Newsgroups: comp.text
Path: utzoo!sq!lee
From: lee@sq.sq.com (Liam R. E. Quin)
Subject: Re: OCR as a way to measure printer quality
Message-ID: <1991Mar27.030244.3074@sq.sq.com>
Summary: This is measuring OCR quality, not printer quality!
Keywords: PostScript, OCR, HP
Organization: SoftQuad Inc., Toronto, Canada
References: <1991Mar22.224813.7086@cbnewsl.att.com>
Date: Wed, 27 Mar 91 03:02:44 GMT
Lines: 38

npn@cbnewsl.att.com (nils-peter.nelson) wrote:
> I went through by hand and found:
>	6 errors in 1728 characters on HP
>	10 errors in 1716 characters on Kodak
> (the errors are all in the OCR, *not* in the printer).
>
>As a free plug to HP, [...] the IIISi, at 15ppm for
>under $6,000 and outstanding quality, is absolutely
>worth considering.


Although I don't (yet) have an opinion on the HPIIISi (apart from disliking
the name!), I do wonder whether it is entirely reasonable to equate quality
with OCR recognition.

Typographical features such as the use of ligatures and kerning often make
life harder for an OCR program but easier for the human eye, to give a
simple example.

Since the documents in question were not produced by the same software,
it seems a little unfair to Kodak.  If this metric were universally
established, the best printers would be those that used the OCR fonts that
one sees on cheques, followed closely by monspaced fonts like Courier.

The error rates quoted seem slightly on the high side to me, but I am not
up to date with OCR software, and perhaps the text was in small sizes.

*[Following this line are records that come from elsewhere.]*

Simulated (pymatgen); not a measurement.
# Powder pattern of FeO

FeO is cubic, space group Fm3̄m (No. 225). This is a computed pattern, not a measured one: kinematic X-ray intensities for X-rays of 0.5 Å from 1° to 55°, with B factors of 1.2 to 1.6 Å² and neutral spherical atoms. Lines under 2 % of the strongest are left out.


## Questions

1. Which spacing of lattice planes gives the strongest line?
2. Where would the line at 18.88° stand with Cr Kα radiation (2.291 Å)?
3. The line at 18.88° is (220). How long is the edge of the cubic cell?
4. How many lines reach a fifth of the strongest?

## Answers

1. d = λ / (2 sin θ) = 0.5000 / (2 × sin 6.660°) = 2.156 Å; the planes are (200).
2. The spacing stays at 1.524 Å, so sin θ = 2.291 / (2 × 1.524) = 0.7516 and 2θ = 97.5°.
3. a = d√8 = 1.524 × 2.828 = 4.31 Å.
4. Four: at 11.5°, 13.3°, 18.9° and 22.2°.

The people for whom this metric _would_ be useful are those who accomplish
file transfer by printing out a document and then scanning it in on another
system... and yes, I have seen this done!    :-(

Lee

-- 
Liam R. E. Quin,  lee@sq.com, SoftQuad Inc., Toronto, +1 (416) 963-8337
``Agree, for Law is costly. -- Very good advice to litigious Persons, founded
  upon Reason and Experience; for many Times the Charges of a Suit exceed the
  Value of the Thing in Dispute.''	Bailey's dictionary, 1636